Death of a Mailman (as a Career)

Recently, the United States Postal Service has begun to air commercials calling for us (and by us I mean government) to save the Postal Service!  We have to save the jobs! We have to save this company because it's useful and all that!

Actually, friends, there are lots of industries that have gone the wayside in history.  The classic example is the buggy whip industry. In the early 1900s when Henry Ford began to mass produce the Model T and that vehicle became widely used and owned, hundreds of thousands of Americans if not millions of Americans stopped using the horse and buggy as their means of transportation.  The buggy whip was the preffered way to let one's horse(s) know it was time to go.  It was essentially the gas pedal equivalent of the horse and buggy. 
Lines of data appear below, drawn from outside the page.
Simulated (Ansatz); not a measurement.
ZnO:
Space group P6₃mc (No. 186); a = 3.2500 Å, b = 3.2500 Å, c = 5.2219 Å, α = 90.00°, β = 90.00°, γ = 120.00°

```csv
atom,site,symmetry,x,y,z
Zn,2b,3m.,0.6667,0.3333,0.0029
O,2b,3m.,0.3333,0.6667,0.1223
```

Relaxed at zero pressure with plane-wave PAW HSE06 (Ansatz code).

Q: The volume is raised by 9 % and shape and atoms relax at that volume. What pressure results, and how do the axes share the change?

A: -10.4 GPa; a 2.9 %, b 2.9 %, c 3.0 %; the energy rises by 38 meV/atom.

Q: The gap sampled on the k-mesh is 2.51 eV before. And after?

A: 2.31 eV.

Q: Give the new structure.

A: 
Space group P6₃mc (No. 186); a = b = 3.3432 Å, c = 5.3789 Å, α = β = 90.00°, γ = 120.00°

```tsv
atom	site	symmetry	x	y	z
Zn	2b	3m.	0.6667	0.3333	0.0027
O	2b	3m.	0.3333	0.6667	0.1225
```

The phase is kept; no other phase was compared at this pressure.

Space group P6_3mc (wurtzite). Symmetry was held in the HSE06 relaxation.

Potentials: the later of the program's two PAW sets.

When the Model T became prevalent, the buggy whip industry eventually died, simply because it was an obsolete industry. Other industries have also died or become much, much smaller. For example, the candle making industry exists, but it is a fraction of it's size prior to the widespread availability of electricity.  This is the way of the Free Market and of progress.

The United States Postal Service (henceforth noted as USPS) is quickly becoming similarly obsolete. There are better choices for shipping packages (namely the United Parcel Service aka UPS and Federal Express aka FedEx). As far as bills, the majority of bills can be paid online. (I personally have to mail only one bill each month of all my bills.  The rest have automated bill pay setup or I can pay them online.) Sending letters as a means of communication is essentially dead with the advent of email, not to mention the fact that telephones of both the cellular and traditional land line variety offer long distance calling at a very reasonable rate so it is easy to call your friends and loved ones rather than writing a letter.

All that is really required is for FedEx and/or UPS to step up and offer letter delivery for the USPS to die quietly as the Buggy Whip industry did. At the very least, the USPS is about to drop off, similarly to the candle making industry as primarily a letter delivering service.

Yes, this does mean the USPS will move slower, but honestly, that just means I need to remember to mail birthday cards a little bit earlier to family and friends out of town. This is not a crisis. This is not the end of the world. Many of those who work in the USPS are going to have to find new employment (may I suggest applying to UPS or FedEx?) but my friends, this is the way of the world! Products and services become obsolete regularly throughout history!

The fact is no amount of government subsidy is going to keep the USPS in demand. It is simply has become barely needed in our modern world. Eventually it won't be needed at all. Actually, if the ability to teleport objects ever becomes possible, FedEx and UPS will become obsolete. If the ability to teleport living beings becomes possible, the auto industry will also be obsolete.  That's what ALWAYS happens.

This is called progress, friends. Free Market progress to be exact. Time to live in the real world. The U.S. Postal Service going the way of the buggy whip industry isn't the end of the world. It's simply a continuation of industrial progress.